Richard III is back from the grave. No, I’m not talking about a heap of bones found beneath Parking Lot A, Leicester, England. The new Netflix-exclusive series House of Cards offers audiences a protagonist equal to scheming old Richard or any heavy-hitting bad guy anti-hero HBO can throw at television viewers. During the show’s first scene, our man, dressed in sharp evening dress, throttles a dog injured in a hit-and-run. He is Senator Frank J. Underwood, and he has a lot more than just mercy killings up his sleeve.

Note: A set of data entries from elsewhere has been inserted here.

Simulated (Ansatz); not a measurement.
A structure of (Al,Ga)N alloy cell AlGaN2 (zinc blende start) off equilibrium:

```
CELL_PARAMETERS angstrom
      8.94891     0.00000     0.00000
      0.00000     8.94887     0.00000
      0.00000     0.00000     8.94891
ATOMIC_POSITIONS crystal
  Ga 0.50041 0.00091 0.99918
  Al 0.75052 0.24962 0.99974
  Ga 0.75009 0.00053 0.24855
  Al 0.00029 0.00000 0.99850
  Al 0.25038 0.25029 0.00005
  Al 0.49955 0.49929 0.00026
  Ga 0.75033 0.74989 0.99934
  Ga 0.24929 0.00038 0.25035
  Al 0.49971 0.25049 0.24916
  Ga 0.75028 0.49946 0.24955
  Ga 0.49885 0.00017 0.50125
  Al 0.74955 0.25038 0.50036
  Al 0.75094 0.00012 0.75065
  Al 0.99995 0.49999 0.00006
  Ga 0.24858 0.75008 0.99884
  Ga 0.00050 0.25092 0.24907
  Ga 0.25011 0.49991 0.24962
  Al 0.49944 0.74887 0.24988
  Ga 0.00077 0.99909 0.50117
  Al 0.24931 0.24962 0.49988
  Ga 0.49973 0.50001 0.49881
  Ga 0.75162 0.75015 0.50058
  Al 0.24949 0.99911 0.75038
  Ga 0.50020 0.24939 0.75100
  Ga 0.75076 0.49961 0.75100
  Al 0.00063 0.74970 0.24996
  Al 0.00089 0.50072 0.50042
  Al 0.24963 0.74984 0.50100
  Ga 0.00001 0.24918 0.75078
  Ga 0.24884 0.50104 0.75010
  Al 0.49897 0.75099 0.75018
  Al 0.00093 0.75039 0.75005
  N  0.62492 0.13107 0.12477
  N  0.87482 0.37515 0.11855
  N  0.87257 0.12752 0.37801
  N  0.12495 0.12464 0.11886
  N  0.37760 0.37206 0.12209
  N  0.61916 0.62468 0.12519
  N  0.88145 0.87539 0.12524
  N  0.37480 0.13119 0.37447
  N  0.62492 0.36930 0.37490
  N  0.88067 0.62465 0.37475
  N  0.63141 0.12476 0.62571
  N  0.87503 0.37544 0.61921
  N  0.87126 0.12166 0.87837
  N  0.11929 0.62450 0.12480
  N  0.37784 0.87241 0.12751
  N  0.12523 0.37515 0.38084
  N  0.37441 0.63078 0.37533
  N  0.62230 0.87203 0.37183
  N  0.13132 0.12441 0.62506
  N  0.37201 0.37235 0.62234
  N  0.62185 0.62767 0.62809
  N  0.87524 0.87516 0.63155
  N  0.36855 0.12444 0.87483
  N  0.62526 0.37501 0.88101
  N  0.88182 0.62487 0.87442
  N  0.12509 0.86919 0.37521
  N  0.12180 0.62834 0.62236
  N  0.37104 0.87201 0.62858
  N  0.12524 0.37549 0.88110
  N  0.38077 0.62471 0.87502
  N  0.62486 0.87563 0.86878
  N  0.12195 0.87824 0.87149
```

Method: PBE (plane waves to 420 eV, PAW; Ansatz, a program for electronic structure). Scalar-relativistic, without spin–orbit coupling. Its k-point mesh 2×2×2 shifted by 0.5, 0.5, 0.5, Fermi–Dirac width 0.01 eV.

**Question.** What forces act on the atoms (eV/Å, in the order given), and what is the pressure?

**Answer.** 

The senator seems like the next contender in a line of dastardly television anti-heroes: Tony Soprano, Dexter, Nucky Thompson. Frank can swear and shout with the best of them, pulling the strings on each of his political puppets all the while. But this politician is more than just brutish; the senator represents a type of character that stretches beyond the television anti-hero into the realm of ancient myth.
Frank is a trickster, an archetype from mythology that lives to create chaos and come out ahead. According to Alexander Eliot’s The Universal Myths, trickster figures appear in folk tales to shake things up, displacing the established order of man and nature, using the weapon of words to accomplish their deceit. The gods or creatures that lay the trickery on thick advance society — taking the unbeaten path to undermine the equilibrium and push mankind forward — whether their acts are kind or malignant.
Ulysses and the Polynesian hero Maui outwitted every strange, one-eyed beast that came their way. In one story, famous from New Zealand to Hawaii, Maui even tried to take on death, hacking at its jaws with a weapon made from the bones of his grandmother.
I can easily see Frank taking on his own mortality, swinging a piece of a dead relative — or maybe he’d just have an unpaid intern do it for him.
Coyote and Raven are two famous aboriginal tricksters; both use language as a weapon, manipulating gods and humans to do their bidding and reaping the rewards of their ingenuity. This is the kind of scheming and fast-talking Frank lives for: he never appears happier than when he outwits whatever giant political machine lies in his path, toppling allies and enemies alike along the way.
The senator for North Carolina is a refreshing kind of character, one that is rarely put to work in a television series so well. Al Swearengen was a solid trickster figure – but the writers of Deadwood fell too much in love with the barkeep, and the show turned into Alapalooza by the third season.
I’m confident House of Cards will continue as it started: balancing the plots with Shakespearean grace and preventing Frank’s asides from curdling with overuse. Senator Underwood may be the best baddie yet, a type of anti-hero that’s both relatively novel and archetypal at the same time. We’ll have to see what new trickery he has in store as season two unfolds. President Underwood?